The manufacturing industry is increasingly looking for process automation solutions capable of increasing efficiency and lowering production costs. For what concerns the variety of applications and the possible benefits that may result from a reliable application in the manufacturing industry, one of the areas of particular focus is the picking of randomly arranged items from a bin carried out by anthropomorphic manipulators, commonly referred to as "Bin Picking".
The automation of machine tools loading currently depends on the use of a completely flexible tool, that is a robot, and an extremely rigid mechanical periphery. The robot can indeed position its extremity anywhere in the work volume with an arbitrary orientation, whereas the mechanical periphery, which is usually made up of vibrators equipped with trap paths is designed to position and orientate a single component. Such rigidity, as well as the need to shake the pieces in order to generate micro-movements and move them, show this approach is not the best solution.
The implementation of a system capable of depalletizing randomly oriented parts by means of an anthropomorphic manipulator would definitely overcome such problems, thus providing an extremely effective instrument in the search for the optimization of production processes.
Early examples of bin picking go back to the late '90s, demonstrators which effectively carried out BIN PICKING on simple components have been presented several times. In spite of such examples, after more than a decade, BIN PICKING still remains a key challenge for the field of vision applied to robotics. What is then the reason which prevented the large-scale deployment of a solution offering such great advantages? A further analysis of the issue, as well as experience, have indicated how numerous and manifold the problems which need to be resolved are:
-difficulties in the recognition of the part
-low flexibility in the acquisition of the new parts
-overlap between the parts which are to be picked up
-interference between the parts in the bin and the gripping organ
-difficulties in reaching the gripping point, due, for example, to the pose of the pieces.
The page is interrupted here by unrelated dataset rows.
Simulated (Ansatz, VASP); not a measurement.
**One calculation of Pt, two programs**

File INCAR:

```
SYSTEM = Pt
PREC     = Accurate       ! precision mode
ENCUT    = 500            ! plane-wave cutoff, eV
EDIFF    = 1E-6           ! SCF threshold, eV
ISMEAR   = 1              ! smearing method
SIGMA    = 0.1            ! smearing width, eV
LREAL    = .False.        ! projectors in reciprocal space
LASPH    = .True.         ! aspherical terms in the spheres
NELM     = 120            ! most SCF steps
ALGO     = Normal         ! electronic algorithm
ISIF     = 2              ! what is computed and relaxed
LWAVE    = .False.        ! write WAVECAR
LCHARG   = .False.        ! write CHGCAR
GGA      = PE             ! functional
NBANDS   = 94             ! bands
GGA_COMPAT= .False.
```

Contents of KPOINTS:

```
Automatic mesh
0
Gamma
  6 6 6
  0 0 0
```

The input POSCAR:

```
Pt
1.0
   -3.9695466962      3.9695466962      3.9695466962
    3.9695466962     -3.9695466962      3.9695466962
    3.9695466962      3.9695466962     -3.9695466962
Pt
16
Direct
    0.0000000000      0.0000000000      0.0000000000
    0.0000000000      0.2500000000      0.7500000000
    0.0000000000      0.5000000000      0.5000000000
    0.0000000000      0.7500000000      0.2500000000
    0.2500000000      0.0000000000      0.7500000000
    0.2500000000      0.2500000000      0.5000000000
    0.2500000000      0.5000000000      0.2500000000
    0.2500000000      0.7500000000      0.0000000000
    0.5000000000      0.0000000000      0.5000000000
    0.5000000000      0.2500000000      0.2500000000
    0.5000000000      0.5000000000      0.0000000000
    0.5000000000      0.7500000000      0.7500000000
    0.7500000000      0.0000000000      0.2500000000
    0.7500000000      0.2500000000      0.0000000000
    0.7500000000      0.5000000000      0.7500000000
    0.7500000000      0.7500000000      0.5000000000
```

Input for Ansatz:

This whole range of serious issues which need to be dealt with using an equally wide range of skills and competences, has seriously limited the diffusion of bin picking systems, thus discouraging many system integrators who did not possess such a wide range of knowledge and expertise from proposing this kind of solutions. Although at present there can be no universal solution to the problem, a careful analysis of every single issue at stake and the right choice of technological solutions can lead to success in an extremely high number of cases.
3D CPS was developed to provide robotic system integrators with an instrument capable of autonomously managing all the problems named above, thus allowing for the development of BIN PICKING applications in an autonomous, rapid and effective way.